The tensile test was carried out with UTS RSA 250kN - universal test machine. The results are presented in Table 2 only for webs and flanges material. For each specimen is indicated the resulted yield strength (fy) and ultimate yield strength (fu). The stress-strain curves prove the normal steel behavior, i.e. an elastic behavior untill yielding, followed by a small yielding plateau, a strain hardening part until necking of the specimen at the ultimate tensile strength. Although the nominal value was 355 N/mm2 (MPa), the experimental measures indicated significant differences varying the thickness of plates. The different values for the yield limit, especially for flanges may have a significant influence on the member capacity.

Fig. (3). Tested coupons after tensile test (6, 8, 20, 15, 10 mm, starting from bottom left counterclockwise) [5].

Table 2. Real material mechanical properties.
Specimen Web Flanges
fy tw [MPa] fu tw [MPa] fy tf [MPa] fu tf [MPa]
C1_8 410 518 267 401
C2_6 319 493 267 401
C3_8 347 502 379 577
C4_6 388 500 379 577
C5_8 347 502 379 577
C6_6 388 500 379 577

2.3. Test Setup and Instrumentation

The testing setup is based on a very simple static scheme. The aim of this scheme is to replicate the real loading condition on a portal frame column, i.e. members subjected to bending moment and axial force (Fig. 4). The experimental specimen, put in a horizontal position, is pinned connected at the bottom end and is rigidly connected to a very stiff and strong loading element. The additional vertical cantilever loading element has a mobile pin near the testing element and is loaded at the opposite free end with a concentrated load, introduced by a hydraulic actuator. Also, this element is lateral restrained at the top in order to avoid out-of-plane displacement due to inherent imperfections. These restrains aim at preventing the rotation of the loading element around his own axis. This fact will avoid the rotation of the specimen around his weak axis. The distance between the loading application point and the specimen centroid, i.e. the load eccentricity, represent the ratio between the value of the bending moment and axial force. Having the same length, at each new experimental test, only the column specimen was replaced.

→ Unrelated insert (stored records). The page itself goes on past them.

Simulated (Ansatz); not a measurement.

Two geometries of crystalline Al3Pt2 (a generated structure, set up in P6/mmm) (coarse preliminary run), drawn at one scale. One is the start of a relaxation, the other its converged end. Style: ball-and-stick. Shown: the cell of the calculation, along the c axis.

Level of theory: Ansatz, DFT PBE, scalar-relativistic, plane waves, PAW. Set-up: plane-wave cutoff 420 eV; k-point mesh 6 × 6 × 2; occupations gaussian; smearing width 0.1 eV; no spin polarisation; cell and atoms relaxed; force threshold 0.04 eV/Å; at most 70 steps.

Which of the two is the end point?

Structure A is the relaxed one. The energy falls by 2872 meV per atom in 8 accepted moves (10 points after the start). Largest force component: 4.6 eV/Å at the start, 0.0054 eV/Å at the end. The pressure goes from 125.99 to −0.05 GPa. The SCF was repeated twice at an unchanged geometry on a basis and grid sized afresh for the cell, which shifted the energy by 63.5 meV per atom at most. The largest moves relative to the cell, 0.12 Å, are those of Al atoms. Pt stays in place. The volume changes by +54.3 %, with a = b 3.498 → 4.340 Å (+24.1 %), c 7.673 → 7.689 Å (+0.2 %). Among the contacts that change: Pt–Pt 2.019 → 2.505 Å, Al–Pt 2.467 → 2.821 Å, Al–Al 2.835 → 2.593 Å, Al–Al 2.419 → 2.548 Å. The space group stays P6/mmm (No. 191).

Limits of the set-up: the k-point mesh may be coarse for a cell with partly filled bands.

Fig. (4). Testing setup and loading scheme (bending moment diagram) [5].

The bottom simple support was designed in such a way to allow horizontal displacement and to prevent vertical displacement both upwards and downwards. For the bending moment to be transferred directly from the vertical column to the tested specimen, it was very important for the mobile pin to work properly. For this particular reason, a roller system was provided (Fig. 5). Besides allowing free horizontal displacement, the simple support prevented the appearance of a horizontal reaction force that would lead to the change of the bending moment diagram. The tested column was considered fixed at the left end and pinned at the right end. The fixed end was made through an extended end plate bolted connection with high strength steel M20 bolts grade 12.9, while the pinned end is made through a flush end connection, with high strength steel bolts M20 grade 8.8.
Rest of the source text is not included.